The first knockings of autumn are in the night breeze and the swirling stench of fried onions bring their own melancholy. There is a game attempt to dispel it with a little pre-match razzle dazzle courtesy of the Crystals, a troupe of adolescent pom-pom girls of varying degrees of ability. Like sherbert fizz cast into grey waters, they do their routine, which involves chanting “cam on, let’s do it!”, after which a selected Crystal is hoist atop the hands of her dancemates, where she perches on one leg. They do it outside the Bargain Bucket next to the cashpoints, they do it near a puddle by the car park railings, earning the odd wry smile for their efforts from passers by. They don’t quite bring that Shea Stadium vibe to bear on the resolutely monochrome and parochial Selhurst ambience. Moreover, their blue and red uniforms make them look like the logos of those imitation KFC outlets you see in high streets, the sort of “Americanisation” which could not be more English. But as they move from location to location, working their way around the stadium, performing the same routine some 20, 30 times, you at least admire their smiling fortitude and stamina.

Inside the ground, the atmosphere is simmering nicely, though some five blocks of seats remain empty. There is a markedly cordial greeting for the pre-kick-off announcement that the global shipping, logistics and marine services provider who go by the name of GAC have extended their sponsorship of the club. Not as bad for them as the days when, à la Rick in The Young Ones, they were forced to sport the word “Virgin” as they capered around the field.

Amazingly, the Crystals are still performing their chant/human pyramid thing on the pitch. As City and Palace emerge from the tunnel, the troupe form themselves into a guard of honour – only for the players to trot out round the side of them, led out by tonight’s referee, a Mr Deadman, who must surely contemplate on a weekly basis a visit to the Deed Poll Office.

City have the best of the opening couple of minutes, almost immediately carving out a chance for Tevez but, much as he was cannoning them hopelessly wide in the warm-up, so he does now. Suddenly you’re aware of how short a man he is, as the derisive barracking rains down from the Palace end. It’s Palace, however, who then get the wind at their backs, with City standing about like aristocratic thoroughbreds puzzled at a pack of stable dogs snapping at their ankles.

Palace defender Clint Hill comes quite close with a header, but then, in a splendid example of un-total football, trots immediately back to his left back sentry post even as Palace maintain the attack. Micah Richards, who these days looks twice the man he used to be, especially around the waist, is sufficiently put out to pick up a booking.

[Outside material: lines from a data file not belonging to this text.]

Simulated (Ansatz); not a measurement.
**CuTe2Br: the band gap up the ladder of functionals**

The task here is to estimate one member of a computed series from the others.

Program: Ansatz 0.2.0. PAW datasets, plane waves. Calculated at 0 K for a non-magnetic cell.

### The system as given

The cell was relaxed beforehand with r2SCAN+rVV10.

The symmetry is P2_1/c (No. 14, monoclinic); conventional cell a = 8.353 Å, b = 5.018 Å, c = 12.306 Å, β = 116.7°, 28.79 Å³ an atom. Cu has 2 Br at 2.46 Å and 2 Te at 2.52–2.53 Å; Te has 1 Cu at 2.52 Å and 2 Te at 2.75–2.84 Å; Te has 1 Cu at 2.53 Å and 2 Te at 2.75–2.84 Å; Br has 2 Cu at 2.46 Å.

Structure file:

Palace continue to charge, though all too often it’s with no thought as to what they’ll do when they reach the opposing penalty box, as they figure they’ll probably have been dispossessed by then anyhow. But still they press and harry, with Darren Ambrose coming close with a long-range shot. City put together the occasional bit of approach play but are thwarted by Palace’s offside trap and the heroic, last-gasp intervention of blotchy British thigh.

Adebayor, who for much of the half has been in breach of Football League rules about spectators on the pitch, eventually troubles Palace keeper Julian Speroni with a shot. Shaun Wright-Phillips puts in a cross that demonstrates just how much taller he perceives his team-mates to be than himself – they must look like 10ft 7ins giants from down there. However, it’s Palace who come closest, in a thrilling but ultimately comical spell of play involving a high ball, an empty net and a confused Freddie Sears. Certainly, City’s defence has an “under construction” feel about it – indeed, a cement mixer and wheelbarrow would slot well into their back four on this showing. Half-time and Palace can feel they’ve had the better of things.

However, five minutes into the second half, with the inevitability of a winning noughts and crosses game, City find themselves with a man over in attack and work the ball to Wright-Phillips who duly smashes home. With the same player hitting the bar following a beautifully woven move a minute or so later, you suspect City are about to fill their boots. But the purple storm is weathered and back come Palace, with Ambrose almost taking advantage of an opportunity, wanting only belief – belief, in this case, that the ball is actually at his feet.

Touré ventures up front, as if unable to take the heat in the back four kitchen, and Palace reassume the initiative, with Victor Moses blasting over the bar. But then Tevez, whom at one point the Palace players were taking turns to kick, redeems a not over-distinguished performance with a headed conversion from a cross, and it’s goodnight from him. A wave of substitutions follows, with Craig Bellamy taking to the field to put in a somewhat peripheral quarter-shift. Wayne Bridge deservedly earns the enmity of the Palace crowd with a pointlessly nasty challenge on Moses which shows the edge the best players have – one steel-tipped with obnoxious over-competitiveness.

As the second half drifts towards the inevitable the plump personage of Neil Warnock on the touchline increasingly takes the eye. Warnock is more than an irascible Championship manager – he is a veritable one-man show. The technical area, about which he paces, stomps and pads, is his stage, the dugout his proscenium arch. Throughout the second period, every gesticulation, every wobble of his girth has a Shakespearian expressiveness. He is like King Lear, expending futile rage across the blasted heath, a colossus of rage. Yet there is also something about him of the air of a man wearing an invisible giant chicken costume. Occasionally, Mark Hughes emerges from his seat, grey-haired and suave, like the Russian impresario in the Powell/Pressburger film The Red Shoes. He is more discreet, but aware that in him the real power lies, not the jester in the spotlight.

Two last chances for Palace – one falls, unfortunately, to pub bloke-resembling Palace favourite Shaun Derry, who scuffs it wide the way you or I would, while Joleon Lescott, who’s been pretty dependable, slips in a patch of grease as he tries to tackle Sean Scannell, only for Scannell to slip over in the same patch. Warm applause from the Palace fans for their team at the final whistle, who acquitted themselves decently against a Man City team who were imperious but not impervious. Palace are defeated, Palace are ramshackle, Palace are potless. But like the hits of the Eighties, Palace will survive, of that you can somehow be sure.